Synergie Program. In collaboration with the Cultural Services of the French Embassy in New York (Book Office)
Born in 1967 in Épernay, in the Marne department, Olivier Philipponnat is the author of Roger Stéphane, enquête sur l'aventurier (with Patrick Lienhardt, Grasset, 2004), a highly-praised biography of the founder of L'Observateur and pioneer of cultural television.
La Vie d'Irène Némirovsky (Grasset/Denoël, 2007), the first comprehensive biography of the author of Suite française (Denoël, 2004 ; Knopf, 2006), is based on letters, archives, and drafts as well as previously unseen texts. The book received Le Point's 2008 prize for biography, and it is scheduled to be published in the United States by Knopf in fall 2008.

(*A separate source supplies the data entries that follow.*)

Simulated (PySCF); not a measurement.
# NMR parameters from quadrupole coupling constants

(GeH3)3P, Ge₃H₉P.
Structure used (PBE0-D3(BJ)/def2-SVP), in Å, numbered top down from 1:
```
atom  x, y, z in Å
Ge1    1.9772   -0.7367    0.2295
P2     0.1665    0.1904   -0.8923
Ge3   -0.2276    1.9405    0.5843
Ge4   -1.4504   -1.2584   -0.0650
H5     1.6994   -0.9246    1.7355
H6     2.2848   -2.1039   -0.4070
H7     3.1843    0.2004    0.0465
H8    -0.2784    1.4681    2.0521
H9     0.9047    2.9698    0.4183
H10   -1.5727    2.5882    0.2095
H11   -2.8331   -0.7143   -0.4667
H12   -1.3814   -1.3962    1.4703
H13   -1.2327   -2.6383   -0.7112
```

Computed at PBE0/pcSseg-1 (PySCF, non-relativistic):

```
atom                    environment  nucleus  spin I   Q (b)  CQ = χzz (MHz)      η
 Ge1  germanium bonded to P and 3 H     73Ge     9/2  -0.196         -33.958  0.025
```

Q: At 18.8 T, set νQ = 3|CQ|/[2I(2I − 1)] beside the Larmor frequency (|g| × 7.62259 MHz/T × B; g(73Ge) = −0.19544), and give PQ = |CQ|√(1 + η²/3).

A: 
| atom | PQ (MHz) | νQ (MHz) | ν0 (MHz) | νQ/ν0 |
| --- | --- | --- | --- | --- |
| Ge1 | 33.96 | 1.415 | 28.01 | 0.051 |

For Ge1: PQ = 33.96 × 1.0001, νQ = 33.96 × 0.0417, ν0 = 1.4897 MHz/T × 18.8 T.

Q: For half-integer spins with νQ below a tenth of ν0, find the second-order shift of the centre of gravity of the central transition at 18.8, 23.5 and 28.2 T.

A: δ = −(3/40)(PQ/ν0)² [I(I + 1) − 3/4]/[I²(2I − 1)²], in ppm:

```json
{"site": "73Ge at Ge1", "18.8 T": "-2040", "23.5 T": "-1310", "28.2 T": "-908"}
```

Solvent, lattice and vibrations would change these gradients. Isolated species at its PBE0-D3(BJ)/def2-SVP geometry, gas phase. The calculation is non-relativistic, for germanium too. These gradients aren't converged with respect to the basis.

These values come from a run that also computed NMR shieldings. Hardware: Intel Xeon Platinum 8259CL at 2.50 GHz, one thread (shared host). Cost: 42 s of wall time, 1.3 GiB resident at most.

He also composed the prefaces to two previously unpublished novels by Némirovsky, Le Maître des âmes (The Master of Spirits, Denoël, 2005) and Chaleur du sang (Denoël, 2007 ; Fire in the Blood, Knopf, 2007), as well as a new edition of Mouches d'automne (Snow in Autumn), along with three previously unknown texts (Grasset, Cahiers rouges, to be published in 2009).
Formerly a music critic at Compact and Cinefonia and now a literary critic for parutions.com and the Magazine des livres, Philipponnat is also the co-author of the Dictionnaire superflu de la musique (Le Castor astral, 2004 ; November 2008 reissue).
Irène Némirovsky, a Russian Jew in Paris
Némirovsky writes Russian in French, observed the poet and Académie française-member Henri de Régnier. This opinion was shared by a number of her peers, struck by the Judeo-Russian context of her first novels. Coming from the pen of an exiled woman who was not principally a writer of fiction, the topic of immigrants and people without a nation was not surprising. Not more surprising than the cynical picture painted of the wheelers and dealers in David Golder (1929), which caused a longstanding misunderstanding about the supposed anti-Semitism of its author. Irène Némirovsky continued to defend herself, without admitting that this book, like the others, was a satire of her own "family circle."
However, Irène Némirovsky barely wrote in Russian and never in Yiddish. Given that she was raised by a French governess and having lived in France during World War I, we have found only a handful of poems in Russian, which point to her daydreamy childhood. She perfected her knowledge of Russian literature as a student at the Sorbonne. In drafts of her novels, certain Russian words, often taken from Tolstoy or Turgenev, filled in where her French vocabulary was missing or her memory failed. We can also see her open enjoyment of Soviet literature and Chekhov, whose biography she wrote.
In this way, since her childhood, Russian was the language of a fantasy country that existed only in her nostalgia – the source of the melancholic tone in her "Russian novels": Les Mouches d'automne (1931), L'Affaire Courilof (1933), and Le Vin de solitude (1935). And let's not forget that Némirovsky imagined Suite française as her War and Peace? Likewise, from L'Enfant génial (1926) to Les Chiens et les Loups (1940), the Judeo-Russian world, altered by memory, has wonderful accents: to read into them a report on the Jewish world would be a gross error.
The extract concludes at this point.